When we've cut government spending by about 25%, and you can still prove that we need more revenue - then I might be willing to talk about tax increases.
More numbers. Wasn't it 40% before? Why 25% now? Why are you unwilling to spend more at a time, like now, when interest rates are ridiculously low? When we need to shore up our infrastructure to remain competitive in the global marketplace?
You're proving my point; your mind starts and stops at "spending high." You can't get beyond that hurdle; as you are unwilling to consider contextual variation. You are steadfast in your ways, relaying on the old "common sense" canard.
To you, borrowing money at a lower interest rate, or in this case, a negative interest rate, is never better than borrowing money at a higher interest rate. Borrowing bad, thrustbucket's brain is done.
When I've maxed out all my credit cards, it's irresponsible of me to be trying to figure out how to get more. The responsible thing to do is to start cutting my expenses, luxuries, and just make sure I can feed and house myself. I expect the same of government.

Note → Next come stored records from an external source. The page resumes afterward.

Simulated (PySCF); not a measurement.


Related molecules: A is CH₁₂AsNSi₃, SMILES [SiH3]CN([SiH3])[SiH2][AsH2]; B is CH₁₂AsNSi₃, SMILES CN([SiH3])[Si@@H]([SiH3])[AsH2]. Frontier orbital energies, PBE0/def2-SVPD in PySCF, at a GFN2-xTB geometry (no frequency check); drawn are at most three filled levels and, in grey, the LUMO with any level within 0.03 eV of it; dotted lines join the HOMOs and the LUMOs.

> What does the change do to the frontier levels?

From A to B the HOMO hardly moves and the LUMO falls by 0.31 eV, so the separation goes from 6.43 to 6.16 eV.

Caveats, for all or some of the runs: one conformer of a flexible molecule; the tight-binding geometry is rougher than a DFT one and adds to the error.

Government is not your family, it is not a business. The debt limit is arbitrarily established and moved time and time again. This "credit card" metaphor truly exposes how shallow your thinking on this is.
So yeah, I guess that makes me a hard-line nutter around these parts but that's largely why I've bowed out of these discussions the past year or so - because what I would consider middle ground most of you would consider unimaginable.
"Once I get everything I want, then we'll maybe talk about giving you a pittance of what you want" is not middle ground - yet you seem to be telling us that it is responsible and moderate to do so. You are a indeed a hard-line nutter in complete denial. At least I've always had the self-respect and vision to recognize how far to the left I am; you're just a simpleton with no deep sense of perspective such that you uncritically absorb every bit of blithering right wing idiocy as gospel truth. You accepted, uncritically, for instance (and continue to accept) that the health care policy proposed by The Heritage Foundation in 1993 and passed by Obama in 2010 is "socialism." That's not quite nutter. It's more like half nutter half village idiot.
But I'm just voicing my opinion, because it's an opinion and all opinions deserve to be heard. I'm not here to convince people that they should think like me.
Nonsense. All opinions do not deserve to be heard. Birthers do not deserve to be heard. People unwilling to make the basest effort to make empirical decisions on policy do not deserve to be heard (that means people like you, who admit to basing virtually all their decisions on some vague demigod of uncritical socialized experience masquerading as a fairy tale you call "common sense," do not deserve to be heard). Someone who thinks spending is too high should be heard, after they've done their homework - not before. Someone who thinks "They Live" was a documentary does not deserve to be heard. And some crazed conspiracy theory Paulistinian does not deserve to be heard, like this guy:
[quote name='packerfan10']Ron Paul did well yesterday.
NAFTA super higher way through Texas and the rest of the nation.[/QUOTE]
riiiiiiiiiiiight. "Google building 7" much, friend?